Credit Card Debt and College Student

From LoveToKnow Creditcards

Credit card debt and college student spending are closely related. It is not unusual for a freshman to not understand how to balance their finances. One problem that plagues incoming students is the large amount of credit card applications that are given to them during orientation, at local banks and the local bookstores. Read on to find out how students can learn to balance their budget and protect their credit.

A college student with a credit card.

Credit Card Debt and College Student Spending

Learning Budgeting at College

Students who have never lived away from home rarely understand how to budget their income. Whether their parents give them an allowance while away at college or they earn their spending cash by working at student jobs, learning how to manage finances is important. Students can learn the basics of managing their finances by taking entry level finance or accounting classes, no matter what their major is. These classes offer information on balancing accounts and credit to debt ratios.

Opening Bank Accounts

Some students may have their first bank accounts when they enter college. Opening an account may be necessary to deposit funds from student loans and grants. Paying tuition for the first time can be a real eye opener, especially if the student has never handled large amounts of money. Unfortunately, many students are also given the opportunity to open a credit card account or line of credit when they open their bank account. Students who don’t understand that overdrafts on their bank account come with fees may be unpleasantly surprised when they get their first bank statement.

Credit card debt and college student spending habits can become problematic if the student is consistently overdrawn on their checking or credit card accounts. Parents can help students understand these problems and advise them against opening these lines of credit. The banks may also close a student’s account if they are constantly overdrawn or have too many returned checks. A young adult who has their account closed for poor spending habits may have to wait five years before they are allowed to open another checking account at another financial institution.
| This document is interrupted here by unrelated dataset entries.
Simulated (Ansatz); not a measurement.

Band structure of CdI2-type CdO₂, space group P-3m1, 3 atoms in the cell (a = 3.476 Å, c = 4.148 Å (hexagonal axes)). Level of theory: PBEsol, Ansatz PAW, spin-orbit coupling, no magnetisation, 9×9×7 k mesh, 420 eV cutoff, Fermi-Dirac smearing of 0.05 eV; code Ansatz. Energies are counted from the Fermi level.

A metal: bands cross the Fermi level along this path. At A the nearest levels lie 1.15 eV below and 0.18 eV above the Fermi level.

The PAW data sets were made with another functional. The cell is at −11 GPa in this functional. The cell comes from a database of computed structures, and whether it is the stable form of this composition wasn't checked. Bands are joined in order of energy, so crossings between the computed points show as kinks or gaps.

Major Credit Card Accounts

The major credit card companies don’t miss a beat when it comes to advertising their services to college students each year. Textbooks are crammed with credit card applications, plastic bags from merchants are full of the applications and most likely, invitations to open an account can be found in the orientation folders given to the students during the first week of college.

Despite the growing amount of credit card debt in the United States, merchants are still willing to hedge a bet when offering credit cards to young people with no credit history. Many credit card companies will even offer secured credit cards to students in an effort to get their business.

Discover, American Express and many card issuers offering Visa and MasterCard credit cards all offer credit to young college students. If a student isn’t able to live up to their end of the deal and pay accounts on time, their credit rating will suffer and they may end up ruining their credit for the next decade. A bad credit rating can affect a person’s ability to land a good job, get a loan for a car or home, or even buy a diamond ring for that special someone.

Who is to Blame?

It is easy to point the finger at credit card companies who seem to be begging young college students to open credit card accounts. However, the students who knowingly open these accounts without the funds to pay them on time are equally as guilty. Parents may also shoulder part of the blame if they never explained debt and good spending habits with their children before they sent them off to college.

Get Spending Under Control

Students who find themselves in trouble and have limited income would be wise to seek out credit counseling before it is too late. Non-profit credit counseling services can help students learn proper budgeting techniques, help them identify spending problems and teach them the proper ways to use credit. Wishing the problem away won’t work since a credit report will follow you around forever.

Conclusion

Students that learn to understand the importance of their credit score and how to budget their finances before entering college will most likely fare better than their uneducated counterparts. Young adults can learn the proper handling of their finances from college courses or from their parents. If a student finds his or herself in trouble with their credit, they might want to consider seeking the help of a credit counselor to bring their budget under control again. Unfortunately, unless credit card companies stop targeting individuals with no real source of income, we can expect credit card debt to soar and the number of bankruptcies from young adults to increase.